Life's A Beach For Jasper White

When Boston chef Jasper White hit upon the idea for his first Summer Shack restaurant, the name alone conjured up happy memories for his Beantown clientele, most of whom grew up summering on Cape Cod, Martha's Vineyard, Nantucket, Maine and Rhode Island.

The idea of being able to eat in a casual clam shack in the middle of Cambridge in the middle of the winter was immediately embraced by Bostonians. There are now four Summer Shacks, including one at Boston's Logan Airport.

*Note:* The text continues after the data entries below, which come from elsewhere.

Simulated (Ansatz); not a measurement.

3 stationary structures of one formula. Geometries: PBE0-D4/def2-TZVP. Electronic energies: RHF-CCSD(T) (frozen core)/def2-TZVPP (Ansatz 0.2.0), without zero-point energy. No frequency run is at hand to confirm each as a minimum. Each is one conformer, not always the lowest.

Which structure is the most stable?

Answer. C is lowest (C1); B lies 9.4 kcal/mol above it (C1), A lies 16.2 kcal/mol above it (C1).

Much of White's previous experiences as a chef were in far more classic, formal hotel restaurants, including The Copley Plaza, The Parker House and The Bostonian Hotel. Along with his wife, Lydia, also a chef, they introduced their own, reworked American cuisine to the area. In 1983, they opened Jasper's on the Boston waterfront, which thrived there for 12 years, winning awards and accolades.

But faced with a harsh reality -- his restaurant was going to be in the middle of the now-infamous Big Dig construction site -- White chose to close Jasper's rather than move it elsewhere. After taking some time off to write cookbooks and ponder his next move, Summer Shack was born. White has now written "The Summer Shack Cookbook."

He's now undertaken the "Chef on a Shoestring" challenge, coming up with a delicious seafood menu for four people for under $40. And seeing as how it's already summer, no need to turn on the heating lamps and ceiling fans to simulate the weather.



Scallop and Bacon Hors D'Oeuvres

Here is a timeless combination that is always a crowd pleaser at cocktail parties. Given the short supply and high price of scallops in the past year, I think this is a great way to serve scallops without splurging for them as a main course. My version uses a pinch of fresh thyme, which tastes lovely with the sweet scallops and smoky bacon. I roll the scallop and bacon in crumbs before I bake them. The fat from the bacon adheres to the crumbs which adhere to the scallops, giving them a nice crunch and extra bacon flavor. For equipment you will need 20 wooden toothpicks, a pastry brush, a small mixing bowl and a baking sheet.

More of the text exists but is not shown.